I know that we are in the midst of alarms, and somewhat exposed to accidents unavoidable in seasons of tempestuous passions. We already have disorder, and violence has begun. I know not to what extent it may go. Still my faith in the Constitution and in the Union abides, because my faith in the wisdom and virtue of the American people remains unshaken. Coolness, calmness, and resolution, are elements of their character. They have been temporarily displaced; but they are reappearing.

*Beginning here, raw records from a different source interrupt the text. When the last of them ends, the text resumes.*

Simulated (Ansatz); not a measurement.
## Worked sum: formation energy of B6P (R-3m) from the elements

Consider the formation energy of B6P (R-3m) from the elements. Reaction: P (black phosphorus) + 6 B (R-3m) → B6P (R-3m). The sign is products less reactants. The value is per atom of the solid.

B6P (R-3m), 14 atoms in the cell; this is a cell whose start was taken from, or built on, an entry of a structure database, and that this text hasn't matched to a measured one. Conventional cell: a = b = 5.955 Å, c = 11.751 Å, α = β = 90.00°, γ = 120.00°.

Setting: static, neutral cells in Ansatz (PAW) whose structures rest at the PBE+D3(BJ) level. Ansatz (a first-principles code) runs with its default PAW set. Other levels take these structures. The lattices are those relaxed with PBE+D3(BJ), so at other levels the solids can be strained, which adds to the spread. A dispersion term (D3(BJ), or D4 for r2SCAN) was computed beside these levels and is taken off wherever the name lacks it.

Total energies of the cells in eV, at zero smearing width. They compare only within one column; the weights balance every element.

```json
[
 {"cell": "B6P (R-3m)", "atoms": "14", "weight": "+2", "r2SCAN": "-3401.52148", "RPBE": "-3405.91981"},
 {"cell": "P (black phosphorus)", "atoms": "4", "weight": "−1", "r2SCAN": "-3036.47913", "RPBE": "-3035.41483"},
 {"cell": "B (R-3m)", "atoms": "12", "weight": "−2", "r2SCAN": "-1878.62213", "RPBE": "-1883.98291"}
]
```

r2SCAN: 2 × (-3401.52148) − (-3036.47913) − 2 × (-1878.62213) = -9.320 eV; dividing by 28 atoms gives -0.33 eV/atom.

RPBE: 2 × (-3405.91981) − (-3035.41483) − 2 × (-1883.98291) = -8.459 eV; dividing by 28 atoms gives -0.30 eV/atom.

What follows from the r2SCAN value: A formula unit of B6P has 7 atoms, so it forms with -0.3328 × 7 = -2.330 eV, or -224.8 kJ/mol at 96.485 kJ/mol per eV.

Soon enough, I trust, for safety, it will be seen that sedition and violence are only local and temporary, and that loyalty and affection to the Union are the natural sentiments of the whole country. Whatever dangers there shall be, there will be the determination to meet them; whatever sacrifices, private or public, shall be needful for the Union, they will be made. I feel sure that the hour has not come for this great nation to fall. This people, which has been studying to become wiser and better as it has grown older, is not perverse or wicked enough to deserve so dreadul and severe a punishment as dissolution.
This Union has not yet accomplished what good for mankind was manifestly designed by Him who appoints the seasons and prescribes the duties of States and empires. No, sir: if it were cast down by factions today, it would rise again and reappear in all its majestic proportions tomorrow. It is the only government that can stand here. Woe! Woe! to the man that madly lifts his hand against it. This nation shall continue and endure; and men, in after time, shall declare that this generation, which saved the Union from such sudden and unlooked for dangers, surpassed in magnanimity even that one which laid its foundations in the eternal principles of liberty, justice and humanity." (Speech of Senator William Seward, January 12, 1861, The Richmond Daily Dispatch)
"If, without damage to the sacred cause
Of Freedom and the safeguard of its laws----
If, without yielding that for which alone
We prize the Union, thou canst save it now
From a baptism of blood, upon thy brow
A wreath whose flowers no earthly soil have known,
Woven of the beatitutdes, shall rest,
And the peacemaker be forever blest!"